Looking closely at a person sitting on a scooter, I chuckle. But when I observe scooter traffic as a whole, I’m in awe.
Arriving in Asia, I thought they were called Mopeds. Turns out mopeds have the word “ped” in them because they often have a mechanism for pedaling in addition to a weak motor. My co-worker Chris set me straight, “Is that what they’re calling them these days? Well, stop. It’s ‘scooter’ here.” Chris is one of those people you listen to even when you haven’t verified with google yet. It’s something about his height and long hair that reminds you of a Viking and the bad guy in a fairy tale mixed together.
Seeing this city even by foot used to be overwhelming when Carrie and I first arrived, so being on a scooter was like a special tour. It still is. I found scooter rides so fun that I don’t know why Tiffany or David even bothered to take me anywhere. They could’ve just offered, “Wanna go down Heping Street and back?”
“Okay, pick you up at 7”
I really trust the way Tiff and David drive. I can’t say the same for Denise, a previous friend and co-worker of mine. My first ride with her was also my first night ride in Taipei, though. I hopped on with Denise, and Carrie rode with Tiffany as they took us to an ice cream shop. The traffic was thick, and Denise was swerving around people, cars, scooters, bikers, stray dogs, all the while yelling at them about their bad driving decisions. You may think she has road rage or is a bad driver. Are those the same thing? But after riding my bike here for a while, I can relate. That’s all I’m going to say about that because if I tell you about how I ring my bell and yell, “Really?” at drivers who pull out in front of me after assuming my bike and legs max out at 3 miles per hour like the other bikers, you might think less of me.
Another scary time was a trip up a mountain to drink tea. David is an excellent driver, and we weren’t in the city, but curvy, narrow mountain roads always make me nervous when I’m a passenger. And, this time my head was about 2 feet from the pavement when we leaned into each curve. It was worth it.
I still enjoy scooter rides even as I’ve begun seeing them in a different light, a foggy, polluted one. On any given bike ride to work, I encounter at least one scooter with major exhaust problems. I always have the urge to punch the person in the face. Imagine yourself huffing and puffing from pedaling, trying to make a green light, and just as you feel victorious, a piece of junk scooter gets in front of you filling your lungs with thick smoke. Please understand that this black stream of monoxide, sulphur, hydrocarbons is continuously pouring out of the exhaust because there is something drastically wrong with the vehicle. There’s no escaping, no alternative air to breath. I can’t switch lanes; my bike and I are lucky to have this meager space allotment as it is. At any moment a bus might be in my way, or a parked car, or a turning car, or a slower bike, or a scooter looking to park, or a pedestrian. If I suddenly deviate my path even three inches, I might cause a wreck.

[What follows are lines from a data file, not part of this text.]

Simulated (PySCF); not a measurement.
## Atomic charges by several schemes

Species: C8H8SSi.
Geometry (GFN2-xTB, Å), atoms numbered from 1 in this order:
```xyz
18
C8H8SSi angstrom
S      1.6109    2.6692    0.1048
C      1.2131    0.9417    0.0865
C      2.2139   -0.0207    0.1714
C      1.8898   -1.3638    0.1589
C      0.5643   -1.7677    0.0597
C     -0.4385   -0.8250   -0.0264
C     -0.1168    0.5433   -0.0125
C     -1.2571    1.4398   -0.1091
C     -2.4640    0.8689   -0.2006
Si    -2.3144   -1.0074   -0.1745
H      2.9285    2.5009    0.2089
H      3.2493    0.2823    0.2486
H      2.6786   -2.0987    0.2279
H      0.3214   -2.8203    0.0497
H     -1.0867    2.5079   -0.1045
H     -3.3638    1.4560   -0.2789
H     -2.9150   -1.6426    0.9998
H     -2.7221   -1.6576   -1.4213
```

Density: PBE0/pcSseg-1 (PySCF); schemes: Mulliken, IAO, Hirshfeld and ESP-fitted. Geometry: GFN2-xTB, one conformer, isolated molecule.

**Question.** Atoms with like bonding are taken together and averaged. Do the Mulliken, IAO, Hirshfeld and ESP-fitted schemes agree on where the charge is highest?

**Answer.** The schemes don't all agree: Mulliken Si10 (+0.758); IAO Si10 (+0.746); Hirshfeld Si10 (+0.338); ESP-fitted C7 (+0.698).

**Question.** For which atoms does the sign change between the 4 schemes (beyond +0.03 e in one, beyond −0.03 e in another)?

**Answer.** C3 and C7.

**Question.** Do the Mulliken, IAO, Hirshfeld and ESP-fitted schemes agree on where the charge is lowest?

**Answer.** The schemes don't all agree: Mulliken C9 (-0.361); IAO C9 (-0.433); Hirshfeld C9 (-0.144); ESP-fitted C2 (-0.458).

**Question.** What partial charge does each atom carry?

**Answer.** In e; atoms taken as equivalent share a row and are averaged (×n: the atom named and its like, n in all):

Saying the streets are congested gives the wrong image. It isn’t bumper to bumper stop and go traffic. Scooters only stop for red lights. They are like ants. Ants can always circumvent obstacles without even slowing their pace. In the photo at the beginning of this post you can get an idea of how many scooters there are compared to cars and buses and how they favor ants.
I hope the rest of these photos help you understand Taipei traffic and the scooter culture. Unfortunately, I usually only have my phone handy when I witness an interesting scooter situation, so the photos are mostly of low quality especially when the scooter is moving, which they tend to do.
Parked scooters. This is a very common sight. All of these photos are pretty mundane actually.
This is near my house where the traffic is comparatively very sparse.
This is still close to my home, but traffic builds up at almost any red light.
Motorcycles are nowhere near as common as scooters, but you see them frequently.
This is one of my all time favorite photos. I took this within the first month of living here. I found it interesting that many people don't adjust the scooter helmets to properly cover their heads. The combination of her helmet and how cute this couple is gets me giggling.
Raincoat, mask for pollution, gloves so his hands don't get tanned.
Jade and I driving a scooter on Green Island
Now Jade's driving
Now I'm driving again
Scooters ready for tourists to rent on Green Island
The lady who rented us a room on Green Island made sure to give us her crappiest scooter she owns since she didn't trust my skills. Smart lady. After the first ride I became much more comfortable and the next day even took us up a mountain trail a little ways. Jade, on the other hand, was comfortable the moment she sat in the drivers seat.